Almost identical in size to the American dime and patterned after the currency, the Canadian ten cent coin is a common form of currency still used today. The ten cent piece, or dime, is the smallest coin produced by the Royal Canadian Mint and has been since 1922, even smaller than the penny coin. Since being introduced into circulation in 1858, the dime has changed its look and composition over the years in relation to the reigning monarch as well as what was happening in Canada at the time. In the early 1900s, the dime would change due to the Royal Canadian Mint being created and a new ruler having taken the throne.
Below, we take a look at the ten cent coins produced from 1900 to 1909, seeing highlights of the coin type as well as what changes took place. The coins of this era would feature a new monarch image as well as changes to the composition.
1902 10 Cent Coins
Beginning in 1902, the ten cent coin would no longer feature the image of Queen Victoria and instead show King Edward VII. King Edward’s image would remain on the dime from 1902 until 1910. The King’s right facing profile image is on the obverse side while the two maple boughs design is placed on the reverse side.
Royal Canadian Mint
Before Canada was an independent nation, the coinage created for the Province of Canada were struck by the Royal Mint of London. It was not until January of 1908 that the Royal Canadian Mint would open its doors after a short ceremony led by Lord Grey and his wife Lady Grey. The Royal Canadian Mint was located in Ottawa and would have just 61 employees when it first opened.
Authorization was actually provided for the Royal Mint to be created in 1901 with the idea first proposed in 1890. It would take some time before the Royal Canadian Mint would be ready for operation in 1908.

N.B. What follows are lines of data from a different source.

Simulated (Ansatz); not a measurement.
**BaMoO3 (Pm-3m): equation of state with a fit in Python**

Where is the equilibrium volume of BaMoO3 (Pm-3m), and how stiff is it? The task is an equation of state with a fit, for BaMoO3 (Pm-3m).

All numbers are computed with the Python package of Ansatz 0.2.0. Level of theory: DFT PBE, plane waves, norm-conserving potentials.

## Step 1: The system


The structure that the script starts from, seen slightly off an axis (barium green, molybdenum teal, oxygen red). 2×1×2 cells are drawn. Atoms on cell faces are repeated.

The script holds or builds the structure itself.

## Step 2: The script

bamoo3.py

It was after the 1908 opening that most all currency was minted in Canada. The design of the coins, including the dime, would remain the same. However, the die axis was changed from coinage to medal except for the 1 cent coins that have always been struck with a medal axis.
1909 10 Cent Coins
In 1909, the ten cent coins struck earlier in the year have slightly smaller leaves with subdued veining similar to the coins struck in previous years. These coins are known as the Victorian Leaf variety. Coins that were produced later in the year will have a slightly broader look to the leaves with veining that is more pronounced. This coin type is known as the Broad Leaf variety. The Victorian Leaf variety can be quite valuable.
From 1908 to 1910, the composition of the ten cent coin would change. The coin would weigh 2.32 grams and have a diameter of 18.034 mm. The coin would be struck with 92.5% silver and 7.5% copper.